At the end of this week’s parsha, after the sin of the Miraglim, the Torah introduces us to the mitzvah of tzitzis. Why does the Torah introduce us to the mitzvah of tzitzis specifically at this point? Is there any connection between tzitzis and the sin of the Miraglim? To understand the connection, we must first recall an important principle.

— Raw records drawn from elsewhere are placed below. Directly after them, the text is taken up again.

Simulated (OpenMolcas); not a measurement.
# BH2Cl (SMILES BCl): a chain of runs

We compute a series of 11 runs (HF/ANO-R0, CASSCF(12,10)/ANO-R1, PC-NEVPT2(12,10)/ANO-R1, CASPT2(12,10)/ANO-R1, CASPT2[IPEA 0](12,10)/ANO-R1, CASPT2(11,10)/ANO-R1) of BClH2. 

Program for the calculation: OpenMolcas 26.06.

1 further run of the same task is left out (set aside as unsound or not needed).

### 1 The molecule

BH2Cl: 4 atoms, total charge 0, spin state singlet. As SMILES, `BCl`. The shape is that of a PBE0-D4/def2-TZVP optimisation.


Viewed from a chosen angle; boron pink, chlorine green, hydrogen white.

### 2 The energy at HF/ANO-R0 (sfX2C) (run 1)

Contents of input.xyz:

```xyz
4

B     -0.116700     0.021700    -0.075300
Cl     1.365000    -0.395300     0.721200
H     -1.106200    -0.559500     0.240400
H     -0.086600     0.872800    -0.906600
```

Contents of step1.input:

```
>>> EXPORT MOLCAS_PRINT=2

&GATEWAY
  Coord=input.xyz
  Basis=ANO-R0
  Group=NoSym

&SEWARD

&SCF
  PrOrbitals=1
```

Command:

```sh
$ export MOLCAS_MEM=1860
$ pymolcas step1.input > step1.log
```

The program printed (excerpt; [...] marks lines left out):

The Bent Path and the Straight Path

Imagine you are walking along a straight path. At any point along the path, if you turn around, you can see where you came from. However, say that the path suddenly takes a sharp turn, bending away from its straight course. Now, if you turn around, you can no longer see the starting point of your journey. The same is true of the physical world in which we live. Originally, the physical world loyally and perfectly reflected its spiritual root. When you looked around, you saw and experienced Hashem, and knew that He created the world; it was like looking back down a straight path. However, after Adam sinned, the entire world fell. The world became a bent path, whereby it is no longer clear where we came from.

The Secret of Tzitzis

This is the secret behind Tzitzis. The Miraglim bent the straight path, refusing to connect the physical world to Hashem, refusing to see past the physical surface. Tzitzis are only required on a cornered garment. It is only when the garment ends, and begins to bend, that are obligated to put tzitzis on those corners. The straight lines of the tzitzis straighten the bent path of the garment. Thus, the tzitzis represent our ability to source ourselves back to Hashem, even on a bent path. The many details of tzitzis beautifully reflect this idea. We wear ticheiles, strings dyed a beautiful ocean blue color, to trace ourselves back to sea, then to the heavens, then to the kisei ha’kavod (Hashem’s throne), and ultimately to Hashem Himself. The gematria of tzitzis is 600, and when you add the eight strings and the five knots you get 613, corresponding to the 613 mitzvos that we use to connect ourselves to Hashem.

The Potential of Sight

We all have our own unique paradigms, the way we see ourselves, experience the world around us, and think of Hashem. The goal of life is to embark on a genuine journey of paradigm shifting. We all have the superpower called choice- we get to choose how we perceive reality and the meaning we give to our experiences. Many of us have sight, but only a few among us truly see. May we be inspired to continuously expand our horizons, revolutionize and reconstruct our set paradigms, and build deeper eyes through which we see the world.